Saturday, February 25, 2017

Lost in the Heavens (Part 2.)

Nanga Baba is completely naked and carries a forked stick with bits of dirty rags tied to it. He lives on a mountain facing the Amber palace and each morning he comes down to the village, takes some sweetmeats from a shopkeeper who gives them to him and then, speaking to no one, returns to his mountain. About half-way up the mountain, at a small temple where there is a spring of water, he washes and eats the sweetmeats, drinks water, and then goes up to his mountain top after making mud balls.
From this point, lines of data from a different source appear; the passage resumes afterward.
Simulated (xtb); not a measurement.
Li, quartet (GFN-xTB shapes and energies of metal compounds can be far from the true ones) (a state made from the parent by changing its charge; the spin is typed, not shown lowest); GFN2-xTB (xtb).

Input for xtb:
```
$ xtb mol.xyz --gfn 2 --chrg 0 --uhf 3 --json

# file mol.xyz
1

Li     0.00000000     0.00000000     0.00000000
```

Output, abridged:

“I asked him what these were for and he told me that he was ordered to throw these “fire balls” on big cities in other parts of the world, and because of this he was very busy and couldn’t come with me. I then asked him what his peculiar forked stick was for and he replied that the stick and the knots of old rags on it helped him to aim and point towards the cities on which he threw the “fire balls.” The Wayfarers – Meher Baba with the God-Intoxicated, by William Donkin, © copyright, 1948, Adi K. Irani

Imagine a pencil with points on either end. Both points are in contact with a piece of paper. One piece of paper represents the gross world—the entire material universe that gross conscious souls see and hear and smell and taste and feel. The other piece of paper represents the higher planes of consciousness in the subtle and mental worlds.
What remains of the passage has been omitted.